Connections are comprehensive and the rear panel, in stark contrast to the simplicity of the minimalist front, is crammed full of sockets of one kind or another. There are three pairs of balanced (XLR) inputs and two single-ended (RCA) ones. There is a balanced XLR line output too which can be used should you feel the need to go for a bi-amped set-up which would be fascinating. Speaker connections are a model of excellence as you can employ 4mm or spade terminals with ease and superbly solid connections. They are some of the best out there.
To further enhance the amplifier’s versatility there are two optional modules available either on delivery or as a half-hour retro-fit by your friendly dealer. Vitus has an excellent reputation where DACs are concerned, and for around £2k you can enhance the possibilities of the RI-101 considerably by adding one. For £3k you have the option of adding a DAC / streamer. These include additional digital inputs and allow the amplifier to function as a digital hub. Now that streaming has really come into its own I can imagine many customers being very interested in this option. The review sample had not been fitted with these modules though.
From the box, I thought the new Vitus to be rather flat sounding and quite dry, which I had anticipated. It was as powerful as expected and the promise of fine detail sitting atop a low-end of unusual power, and impressive grip needed several days to come together and a few weeks of musical work-outs before finally expanding into the joyous, muscular device that sits atop some Stillpoints as I write. Just have a bit of patience and it will come good as the whole scope and presentation of the amplifier moves to another level, the focus clicks into place, and the recorded ambience opens wider and wider. It’s about now that it really begins to flex its considerable muscles at all levels and gets to grip with really ‘driving’ the speakers.

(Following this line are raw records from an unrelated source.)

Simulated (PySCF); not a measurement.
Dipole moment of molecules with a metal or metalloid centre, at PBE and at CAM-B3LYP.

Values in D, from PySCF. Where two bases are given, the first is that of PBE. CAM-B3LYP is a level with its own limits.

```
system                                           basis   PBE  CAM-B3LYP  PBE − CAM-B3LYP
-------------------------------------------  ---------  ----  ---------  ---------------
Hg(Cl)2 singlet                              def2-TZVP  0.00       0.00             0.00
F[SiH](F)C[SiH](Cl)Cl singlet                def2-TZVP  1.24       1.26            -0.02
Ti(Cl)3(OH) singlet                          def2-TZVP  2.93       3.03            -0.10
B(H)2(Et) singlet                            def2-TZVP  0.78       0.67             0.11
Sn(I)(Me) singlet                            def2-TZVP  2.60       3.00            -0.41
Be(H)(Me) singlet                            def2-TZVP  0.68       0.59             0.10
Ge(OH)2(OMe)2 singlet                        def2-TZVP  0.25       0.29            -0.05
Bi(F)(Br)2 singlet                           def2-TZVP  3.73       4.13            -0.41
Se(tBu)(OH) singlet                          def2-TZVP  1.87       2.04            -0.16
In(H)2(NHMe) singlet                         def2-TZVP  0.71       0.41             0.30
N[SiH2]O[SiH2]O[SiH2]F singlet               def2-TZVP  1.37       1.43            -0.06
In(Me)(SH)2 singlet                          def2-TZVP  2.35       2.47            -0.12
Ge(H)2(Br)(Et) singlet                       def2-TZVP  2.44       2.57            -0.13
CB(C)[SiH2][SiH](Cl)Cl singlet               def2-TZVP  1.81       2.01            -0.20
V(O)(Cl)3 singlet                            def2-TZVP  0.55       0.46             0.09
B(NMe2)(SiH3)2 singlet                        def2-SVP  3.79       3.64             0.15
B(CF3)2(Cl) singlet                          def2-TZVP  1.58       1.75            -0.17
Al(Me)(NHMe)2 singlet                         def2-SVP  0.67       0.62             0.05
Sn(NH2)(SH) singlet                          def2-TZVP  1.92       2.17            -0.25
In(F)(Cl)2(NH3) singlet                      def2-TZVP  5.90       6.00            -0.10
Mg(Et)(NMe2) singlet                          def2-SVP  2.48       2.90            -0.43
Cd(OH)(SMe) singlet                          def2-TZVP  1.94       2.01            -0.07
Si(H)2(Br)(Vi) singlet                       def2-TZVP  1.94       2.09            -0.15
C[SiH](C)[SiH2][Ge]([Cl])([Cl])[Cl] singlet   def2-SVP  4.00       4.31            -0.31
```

So, I am trying to learn the ‘Kid Charlemagne’ guitar solo (from The Royal Scam), played by Larry Carlton, courtesy of Tidal and the RI-101 has taken over amplification duties while a dCS Vivaldi DAC is giving it every musical chance to perform. Down in the basement of the song lurk Bernard Purdie and Chuck Rainey, the drummer and bass player, and I became entirely fascinated with the semi-shuffle pattern they are laying down. The Vitus has complete control over the song and the recording. Bernard is the master of doing everything while seeming to do very little. His little pushes and angular rhythmically hypnotic skips are really what drive the song and give it such a classy feel. The RI-101 punches this rhythm out, and the way that his very understated bass drum works with Chuck Rainey’s astonishingly precise bass guitar is nothing less than magical, bringing a really locked-in feel. This amplifier allows you to delaminate the song if you want. This is a rhythm section like very, very few others and I cannot think I have ever heard better. The sense of movement through time and the way that these guys bring their utterly superb skills to the song, with so little apparent fanfare, move it to another, timeless level. I love the way the Vitus resolves all these components and that the increases in resolution and quietness have been so brilliantly incorporated to the benefit of the music. It’s not so much the extra detailing of the instruments but more about highlighting the way that the instruments are being played for me. It is also very good at allowing you to easily follow each and every line while maintaining a clear view of the whole. As for the guitar solo? It is one of the greats in my opinion, but I’m still struggling with that one I’m afraid.
The amplifier can swing a mighty 300 watts into 8 ohms and this, of course, is one of its significant features. As I asked earlier, who needs 300 watts? In my small room, I probably don’t, but that bottomless well of power makes itself felt even at modest levels to give a notable sense of ease to the dynamics. It’s that sense that you really need to hear to appreciate. Such a well of power is not only about volume. Add the increases in amplifier resolution and a purer sense of clarity to the rest of the onboard improvements, and you’ll realise that this has released the amplifier to open new musical details and subtleties and quite often, that’s where the magic lies.
The bass delivery is excellent and even better when you realise how joined-up it is with the entire bandwidth. It is about as tight and grippy as I have heard, but there is not even the slightest hint of compression or any compromise in extension. Tonally it is superb too. Push the RI-101 and it will ask big questions of the whole system. Play some music with thunderous bass and some serious drive and the RI-101 shows what it is all about. I have spoken in the past at the way the Class A Vitus amplifiers have such a beautiful way of unfolding rhythms, tempos, and sheer pace and have often described them as being like a fast flowing river of movement. The improvements to this new amplifier suggest that the Class A setting is not wholly responsible for this. This Vitus is a driving, punching rhythm machine. It delivers timing emphasis with ease and has the speed of recovery to match its sense of impact and note shaping. I can’t help but feel that this comes under the general heading of resolution that I see as covering a lot more than instrumental or vocal detail. The vital way that Hans Ole’s products illuminate musical movement inevitably has something to do with the inordinate amount of care taken with the power supply in his amplifiers. Add the lower noise floor and the excellent leading-edge control, ask it to drive a system fully capable of responding to high-end musical demands, and the new amplifier seems to be a much more capable performer that operates at a higher level altogether than the model it supercedes.